We’ve been doing a lot of work recently in product design for women. There are many commonly cited issues with designing for women, from forgetting that we are “women”, not “girls”, to thinking that making a product pink is the only way we will buy something. But there are some basic female insights that could go a long way in thinking how to design for women.

1. I carry a bag.
Many times, when designing a portable device, the inclination is to make it small so it will fit in a pocket. Small is not helpful to me as a woman. I do not carry things in my pocket if I can help it. I carry a bag. Something tiny and slick is the worst thing possible to throw into a purse. In my bag, I have tons of smaller bags that feel different from one another. I use those bags to contain smaller, slick objects so that I can easily locate and use those items. Make it easy for me to find it in my black hole of a bag. Make it feel different. Or better yet, let me operate it by tactile interface.

2. I wear jewelry.
However, something small could be infinitely useful if it were attached to me. There are plenty of wearable opportunities in my life. I wear jewelry. Men do not often wear jewelry, but I do. And when I wear jewelry, I don’t want it to look like a piece of machinery or a giant scuba watch. I want things that are simple and elegant. Functional is great, as long as it has some style to it. By the way, pink is not a style.

3. The older I get, the less I can see.
I have a friend, aged 58, who was recently complaining to me about her potions in the shower. “I’m supposed to wear my reading glasses in the shower? I can’t tell if I have shampoo or conditioner.” The type was way too small. So instead, she buys different color bottles for the shampoo and conditioner so that she can easily tell them apart. When designing for real women, realize they’re not all 18. Older women want to use technology, too. Use other types of cues and output besides just tiny text on a tiny screen. Look to voice, gesture, and tactile methods to communicate.

4. I use a lot of new technology.
In fact, it was recently revealed that older women are actually the dominant users of new digital devices. So go ahead, design for your mom. She’s probably more important to the adoption of new devices than those college age boys most think are going to be the first to use it.

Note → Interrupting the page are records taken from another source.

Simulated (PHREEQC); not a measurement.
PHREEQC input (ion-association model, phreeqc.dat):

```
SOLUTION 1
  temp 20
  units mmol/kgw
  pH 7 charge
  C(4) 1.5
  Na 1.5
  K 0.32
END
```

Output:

5. I not only manage my life, but all of my family’s life as well.
Women are the pivot point between home and work. We are most often the people that make sure that our kids get to all their after school activities while simultaneously ensuring that our big presentation is ready to go the next day at 8 a.m. after we drop our dad off at the doctor. Women’s lives are about managing multiple complicated responsibilities. Create tools that help us manage that chaos. And remember, it’s very likely that our children and parents are probably going to use our device.

6. I think spatially.
Many studies into how people process digital space have discovered that women perform best when given the opportunity to understand spatial relations between objects. Providing me with real world spatial cues (signposts, orientation, landmarks, lighting cues) will help me to process digital information. Additionally, allow me the opportunity to create spatially relevant areas on the device as buckets of information. In other words, let me assign meaning to areas of the device and organize my information around those signposts.